The “K” States: Kansas and Kentucky

Toto, I have a feeling we’re not in Kansas anymore.”

— Dorothy in The Wizard of Oz (2019 Road Trip)

Have you ever wondered where the Geographical Center of the 48 Contiguous States is located at (and yes, 48 since it excludes Alaska and Hawaii)? Well, standing at the official center last year in Lebanon, Kansas was an exhilarating experience! Standing in the center is like standing at the origin of a coordinate plane. In simpler terms, the distance that runs North and South is equivalent while the distance that runs East and West is the same. Despite the initial sentiments of isolation, I instantly had an epiphany and a renewed sense of pride for my country. There is something to be said about the quaint small towns that may inhabit the State along with the friendly camaraderie that evoked a feeling of Americana which thrives in the American spirit. Driving along the infinite roads with rows of corn and greenery on both sides of the car is a memory in itself. While passing through Cawker City, I saw the World’s Largest Ball of Twine!  As the clouds rolled by in the great blue skies, I took in this scenery as the warm beating sun transcended through my side window. After hundreds of miles of straight roads ahead, rural almost instantaneously shifted to the “up and coming,” Wichita. The hotel was filled with people, families, and workers on business trips among many others. It was then that I realized that I am not only a traveler, but I am also an all American girl! 

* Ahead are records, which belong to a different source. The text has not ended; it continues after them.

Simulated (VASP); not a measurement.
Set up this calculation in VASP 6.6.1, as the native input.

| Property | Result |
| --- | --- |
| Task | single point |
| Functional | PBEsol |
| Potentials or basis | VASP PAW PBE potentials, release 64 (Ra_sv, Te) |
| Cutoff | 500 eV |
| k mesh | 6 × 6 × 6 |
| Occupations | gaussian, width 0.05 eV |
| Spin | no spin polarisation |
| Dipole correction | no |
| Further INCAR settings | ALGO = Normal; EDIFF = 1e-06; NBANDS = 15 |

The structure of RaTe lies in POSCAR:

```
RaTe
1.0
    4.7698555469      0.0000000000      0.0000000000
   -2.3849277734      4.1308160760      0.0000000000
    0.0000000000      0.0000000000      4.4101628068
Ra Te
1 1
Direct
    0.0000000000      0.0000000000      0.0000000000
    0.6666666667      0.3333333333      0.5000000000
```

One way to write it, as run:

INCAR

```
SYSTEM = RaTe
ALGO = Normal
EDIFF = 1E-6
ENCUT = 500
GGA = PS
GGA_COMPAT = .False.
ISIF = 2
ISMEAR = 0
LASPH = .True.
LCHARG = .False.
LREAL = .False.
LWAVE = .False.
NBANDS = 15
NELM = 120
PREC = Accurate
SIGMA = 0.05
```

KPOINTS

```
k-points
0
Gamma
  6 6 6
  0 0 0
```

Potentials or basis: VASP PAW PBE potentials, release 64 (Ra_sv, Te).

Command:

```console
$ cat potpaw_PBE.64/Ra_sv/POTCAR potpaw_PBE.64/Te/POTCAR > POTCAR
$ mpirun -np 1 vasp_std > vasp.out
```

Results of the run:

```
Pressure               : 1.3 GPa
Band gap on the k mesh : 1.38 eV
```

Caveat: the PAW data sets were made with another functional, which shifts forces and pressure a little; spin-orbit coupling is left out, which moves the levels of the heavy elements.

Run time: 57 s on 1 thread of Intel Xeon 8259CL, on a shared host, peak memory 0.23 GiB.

The Kentucky Derby, whatever it is- a race, an emotion, a turbulence, an explosion- is one of the most beautiful and violent and satisfying things I have ever experienced.”

— John Steinbeck, American Author (2019 Road Trip)

As we crossed the border from Tennessee to Kentucky, I noticed that the air was sort of misty with fresh air. It was midday when we embarked on our brief expedition to the Cumberland Gap National Historical Park. After spending several minutes driving through a long tunnel, which was under the Cumberland Mountains, to get to our destination, the light at the end opened to the “first gateway to the West,” which eventually led us to a Visitor’s Center that was lined with fluttering butterflies. It was a pleasant greeting since we were officially standing at the Tripoint between Kentucky, Tennessee, and Virginia. Although we did not spend an incredible amount of time in Kentucky, visiting the Cumberland Gap National Historical Park was an educational and pleasant experience.